Ignoring the specific database case, the general case is where you have a component which cross-cuts over multiple loosely coupled or even orthogonal components, and requires the use of mutexes. If you are lucky, you can find ways to give each of the loosely coupled components their own mutex for the cross-cutting component, but if not, recursive mutex’s may be the easiest way to avoid tight coupling.

Mr. Suess also takes issue with my notion of recursive locks being useful for page-level locking if you have to lock two records that may or may not be on the same page. His suggested algorithm is to always lock the record with the smaller primary key first, and then only acquire a lock for the second record if it is on the same page. It is a good strategy, and one that avoids deadlocks without having to think very carefully.
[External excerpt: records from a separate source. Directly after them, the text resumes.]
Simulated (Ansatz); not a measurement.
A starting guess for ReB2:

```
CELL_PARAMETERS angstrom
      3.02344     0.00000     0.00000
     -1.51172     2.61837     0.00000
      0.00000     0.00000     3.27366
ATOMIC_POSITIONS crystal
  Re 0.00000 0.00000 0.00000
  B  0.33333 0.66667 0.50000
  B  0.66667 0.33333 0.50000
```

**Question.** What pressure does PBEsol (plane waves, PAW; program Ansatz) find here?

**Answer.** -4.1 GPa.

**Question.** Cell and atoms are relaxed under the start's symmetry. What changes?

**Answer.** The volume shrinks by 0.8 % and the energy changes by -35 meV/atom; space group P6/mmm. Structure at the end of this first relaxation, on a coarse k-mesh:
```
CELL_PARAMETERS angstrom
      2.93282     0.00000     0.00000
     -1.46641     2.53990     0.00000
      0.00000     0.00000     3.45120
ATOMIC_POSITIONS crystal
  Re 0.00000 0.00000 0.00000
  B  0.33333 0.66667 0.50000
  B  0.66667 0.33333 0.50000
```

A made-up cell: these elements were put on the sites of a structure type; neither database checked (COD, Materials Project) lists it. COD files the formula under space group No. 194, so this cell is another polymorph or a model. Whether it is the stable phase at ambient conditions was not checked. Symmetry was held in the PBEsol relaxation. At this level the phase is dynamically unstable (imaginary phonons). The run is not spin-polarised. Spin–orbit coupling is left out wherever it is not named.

I would say the above approach is getting dangerously close to a recursive lock. Yeah, you don’t have a counter, but you are going to have to have some variable that tracks whether you need to unlock the second record (and third, if there are more lookups). To the extent that it isn’t the same, you are losing some ecapsulation of the locking. But that’s not the big problem. The big problem is that the algorithm relies on two assumptions:

  1. You have a priori (before doing any locking) knowledge of the primary keys of both records.
  2. Your API provides you with a way of determining whether two primary keys share the same page.

Case #1 is often not true. For example, if your records have a parent-child structure, you might not know the primary key of the parent until you’d already locked the child (or vice-versa). You could then unlock after getting the info and then lock them in the appropriate order, but of course, you’ve burned up some extra synchronization time (read: less concurrency) and by then the parent-child relationship might have changed.

Case #2 is surprisingly often not true. The reason for this is that people like encapsulation, and exposing things like page/bucket allocations is seen as unseemly. I’m not sure I entirely agree, but I can’t think of a case where this was exposed (this is one of many reasons why programmers tend to hate page-level locking).

Mr. Suess does come rather close to identifying where the recursive key might cause you problems in this scenario. Using it to safely and cleanly do page level locking with two records works iff you have only one thread that is locking multiple records. Otherwise the first thread might try to lock page A, then page B, while another thread tries to lock page B, then page A. Deadlock ensues. So where does this approach come in handy? Well, when you have some batch process that runs in the background (saying auditing the database’s data, deletes orphaned descendants or perhaps doing some data mining) that does more significant analysis than the interactive processes.

So yeah, this is one of those dark areas where you really should only use it if you know exactly what you are doing.

Mr. Suess also does not understand this case:

the lock explicitly exists as a trade off between concurrency and resources like CPU, memory and IO (caching forexample).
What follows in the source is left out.